Tonight in old Parliament House in Canberra, Kevin Rudd and Tony Abbott will digitally prostrate themselves before the movers and shakers in the conservative Christian community, participating in an internet discussion around faith, policy and the political agenda of evangelical and fundamentalist church groups around Australia.

Organiser Jim Wallace, from the Australian Christian Lobby (ACL), claims that about 100,000 people logged onto the webcast last time for the pre-election discussion with Howard and Rudd, and that this time he hopes for 300,000 participants. Whether these numbers are real or imagined, the professed influence of the religious right is certainly open to question

In December last year, an analysis by Dr Rodney Smith, from the Department of Government and International Relations at Sydney University, found that the supposed electoral clout of the religious right was a myth, and that it had no influence on the 2007 federal election.

Dr Smith also makes the claim that “Labor under Kevin Rudd made no attempt to court the Christian right … during the 2007 election campaign” — but on this point I strongly disagree.

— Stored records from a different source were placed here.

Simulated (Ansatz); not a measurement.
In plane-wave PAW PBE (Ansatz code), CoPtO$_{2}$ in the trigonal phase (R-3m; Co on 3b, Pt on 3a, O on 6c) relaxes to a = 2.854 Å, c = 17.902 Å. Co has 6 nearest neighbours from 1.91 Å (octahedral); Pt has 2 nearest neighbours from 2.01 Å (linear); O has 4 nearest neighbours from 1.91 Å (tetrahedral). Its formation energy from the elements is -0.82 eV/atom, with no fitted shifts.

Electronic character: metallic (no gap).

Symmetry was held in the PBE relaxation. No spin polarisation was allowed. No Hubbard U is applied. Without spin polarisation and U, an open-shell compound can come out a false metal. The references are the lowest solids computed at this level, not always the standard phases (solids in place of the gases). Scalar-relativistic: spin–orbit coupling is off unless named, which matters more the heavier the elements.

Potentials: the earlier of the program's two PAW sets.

If my sources are reliable, then Rudd gave two specific yet covert commitments to Wallace in 2007 in the hope of attracting Christian voters: first, he promised to quash any attempts by the Stanhope government in the ACT to enact a civil union scheme for same-sex couples that included any element of ceremony, and second; he promised to censor the internet within three years.

Certainly, if true, this Faustian deal would go some way to explaining the bloody-minded and ham-fisted way in which Rudd Labor has pursued these two particular issues over this term of government in the face of strong public opinion. And it remains the case that the ACL is the only lobby group in the country that publicly supports the Rudd/Conroy plan to censor the internet.

On the first issue of civil unions, the religious right feel let down, if not betrayed by Rudd, because Stanhope did enact a civil union scheme for same-sex couples and it does contain a ceremony, albeit not as marriage-like as first intended by Stanhope. The scheme was amended a little following pressure from federal Attorney-General Robert McClelland, but as far as most right-wing Christians are concerned, it’s just gay marriage by another name.

When the Howard government, with Labor support, banned same-s-x marriages in 2004, the religious right could have been forgiven for thinking that that was the end of matter. But in the six years since then, more and more countries have enacted marriage equality, further isolating Australia, while public support among Australian voters for marriage equality has jumped from 39% to 60%.

Many Labor MPs know they are on the wrong side of history on this legal and social reform, conscious that it will come back to haunt them much like the White Australia Policy did. In light of this, you can expect some Dorothy Dix questions from the Christian audience tonight, keen to keep Rudd holding the line on this matter as his caucus wobbles.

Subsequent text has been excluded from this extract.